UNABLE TO GET IDLE TO RUN

Laura Creighton lac at openend.se
Sun Nov 1 11:17:31 EST 2015


I managed to delete the real mail I would like to reply to.
This is, at least in the same thread ....

In a message of Mon, 02 Nov 2015 01:27:23 +1100, "Steven D'Aprano" writes
a reply to Michael Overtoon:

> Users are inclined to ignore alerts, dialogs and error messages, and
> applications try very, very hard to reinforce that tendency.

http://ux.stackexchange.com/questions/4518/should-alert-boxes-be-avoided-at-any-cost

(ok posting of question.)

> Good to see that IDLE is going to continue that fine old tradition of
> degrading usability for the sake of a quick and easy non-solution to a
> problem.

I think you owe Michael an apology.
Winning an argument on  'I should I get it my way because I can come up with
a pithy and condescending way to phrase my objection to what you
want to do' seems morally bankrupt to me.  Ditto on the idea of bashing
him just because he is handy and the world is a bad place for you right 
now.  It hardly counts as a technical reason for or against the issuing
of warnings in idle, or the more severe 'not allowing you to save'.

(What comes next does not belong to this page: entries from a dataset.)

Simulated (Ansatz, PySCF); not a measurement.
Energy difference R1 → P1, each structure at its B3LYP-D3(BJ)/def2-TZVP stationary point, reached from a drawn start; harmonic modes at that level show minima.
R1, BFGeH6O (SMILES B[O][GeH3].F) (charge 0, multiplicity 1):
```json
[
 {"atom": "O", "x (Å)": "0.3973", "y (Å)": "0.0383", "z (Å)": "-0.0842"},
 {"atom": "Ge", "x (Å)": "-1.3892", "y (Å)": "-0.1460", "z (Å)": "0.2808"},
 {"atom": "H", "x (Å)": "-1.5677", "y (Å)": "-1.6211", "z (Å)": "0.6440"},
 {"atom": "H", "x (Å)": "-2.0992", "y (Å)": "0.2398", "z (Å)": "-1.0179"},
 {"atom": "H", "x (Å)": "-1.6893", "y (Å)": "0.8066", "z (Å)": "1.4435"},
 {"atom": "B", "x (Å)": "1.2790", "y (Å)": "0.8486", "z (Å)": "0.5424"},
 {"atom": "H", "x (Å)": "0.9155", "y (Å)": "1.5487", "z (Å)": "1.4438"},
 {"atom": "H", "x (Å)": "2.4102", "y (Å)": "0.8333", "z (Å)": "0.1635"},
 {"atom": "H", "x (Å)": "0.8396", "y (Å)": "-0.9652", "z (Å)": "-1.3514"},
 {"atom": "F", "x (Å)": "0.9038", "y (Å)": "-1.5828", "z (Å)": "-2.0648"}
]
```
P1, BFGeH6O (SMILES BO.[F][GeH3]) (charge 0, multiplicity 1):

I have a professional carreer based on saying 'do not blather useless
error/warning messages' at people.  I am pretty much always on your
side of the argument.  But, here we are, first time in 22 years, and
I am here arguing in _favour_ of a warning message. :)

I very much want to convince Michael that my warning will be sufficient,
thus preventing people from writing out strings.py is unnecessary.
It's going to be damn hard to do so if he is stung by your 
non-constructive (however brilliant) remark.